Zimbabwe are the masters of glorious failure, with a football history based on near misses and hollow victories after the real prize has been lost.
Nickname: The Warriors
Coach: Sunday Marimo
Captain: Peter Ndlovu
Cup record: First appearance
Such is the country's reputation for spectacular collapse in the qualifying stages, it has taken them 23 years to finally bury the 'nearly men' tag and qualify for their first Cup of Nations.
The Warriors sneaked in through the back door after picking up the best-placed runners-up ticket and they will do well not to finish bottom of their group in the finals.

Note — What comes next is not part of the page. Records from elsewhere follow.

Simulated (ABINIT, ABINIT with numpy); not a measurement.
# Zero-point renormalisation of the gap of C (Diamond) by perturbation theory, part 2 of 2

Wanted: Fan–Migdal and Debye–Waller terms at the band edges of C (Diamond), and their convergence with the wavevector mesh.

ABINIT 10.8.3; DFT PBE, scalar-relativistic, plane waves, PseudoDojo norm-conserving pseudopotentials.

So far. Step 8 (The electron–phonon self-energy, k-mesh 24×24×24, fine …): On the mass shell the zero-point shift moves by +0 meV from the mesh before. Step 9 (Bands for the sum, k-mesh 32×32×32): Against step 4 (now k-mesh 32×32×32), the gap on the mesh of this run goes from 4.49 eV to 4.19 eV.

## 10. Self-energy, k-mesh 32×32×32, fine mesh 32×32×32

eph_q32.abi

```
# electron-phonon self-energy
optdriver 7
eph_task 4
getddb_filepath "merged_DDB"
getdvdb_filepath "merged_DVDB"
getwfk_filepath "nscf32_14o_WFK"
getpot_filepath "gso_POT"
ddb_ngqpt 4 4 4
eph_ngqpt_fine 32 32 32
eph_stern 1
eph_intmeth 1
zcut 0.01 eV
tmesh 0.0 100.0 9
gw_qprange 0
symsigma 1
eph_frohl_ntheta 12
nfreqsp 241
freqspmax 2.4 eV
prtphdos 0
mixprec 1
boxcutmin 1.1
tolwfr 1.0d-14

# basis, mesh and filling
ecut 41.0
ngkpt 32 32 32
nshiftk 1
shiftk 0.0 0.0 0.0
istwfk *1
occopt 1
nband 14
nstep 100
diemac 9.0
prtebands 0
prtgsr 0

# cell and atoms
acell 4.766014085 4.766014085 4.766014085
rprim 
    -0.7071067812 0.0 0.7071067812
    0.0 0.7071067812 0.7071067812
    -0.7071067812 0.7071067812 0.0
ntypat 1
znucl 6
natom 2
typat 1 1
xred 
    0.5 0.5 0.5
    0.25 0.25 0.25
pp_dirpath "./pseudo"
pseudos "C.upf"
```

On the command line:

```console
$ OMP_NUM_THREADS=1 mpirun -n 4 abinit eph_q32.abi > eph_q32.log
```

Locally-based players make up more than half of the squad for Tunisia 2004, while the others play in South Africa and Europe's lower divisions.
Did you know? Peter Ndlovu is the longest-serving African professional in English football. He was first signed by Coventry City in 1991 and now plays for Sheffield United.
Although Tunisia 2004 represents his first shot at the major prize in African football, Sunday Marimo holds the distinction of succeeding where others before him have failed.
Sunday Marimo made history for Zimbabwe
And qualifying the Warriors for their first ever finals was an achievement made all the more remarkable by the fact that it came against a backdrop of administrative chaos and severe financial difficulties.
Marimo, who took over as coach in May 2002, is well respected by the players and adored by the public.
Kaitano Tembo is the team's vice-captain and a tower of strength in defence. The South Africa-based central defender has excelled since being recalled to the Warriors by Marimo.
Zimbabwe's chances of progressing beyond the group stage could hinge on whether the 33-year-old can deal with the threat posed by some of Africa's deadliest strikers.
Strength in depth remains a real problem for the Warriors, which is why they are something of a one-man team centred around Peter Ndlovu.
Zimbabwe are simply not the same team without him, in terms of both his individual contribution and inspiration he brings to team-mates.
As captain of the side, the 30-year-old is constantly urging on the younger players and motivating the team to lift their heads when things do not go their way.
Peter Ndlovu inspires team-mates
As he was playing football in the rural areas just over three years ago, Energy Murambadoro's wildest dreams would not have depicted him appearing at Tunisia 2004.
But his ability between the posts will surely be under intense scrutiny when he comes up against the likes of Ahmed 'Mido' Hossam and Samuel Eto'o Fils.
Zimbabwe are in a tough group, so there will be little shame if, as expected, they finish bottom.
Marimo sees reaching the quarter-finals as the benchmark of success, but does anyone else really expect them to do much in this Cup of Nations apart from turn up?
Unlike their politicians, though, the Warriors are unlikely to blame the British government if they fail!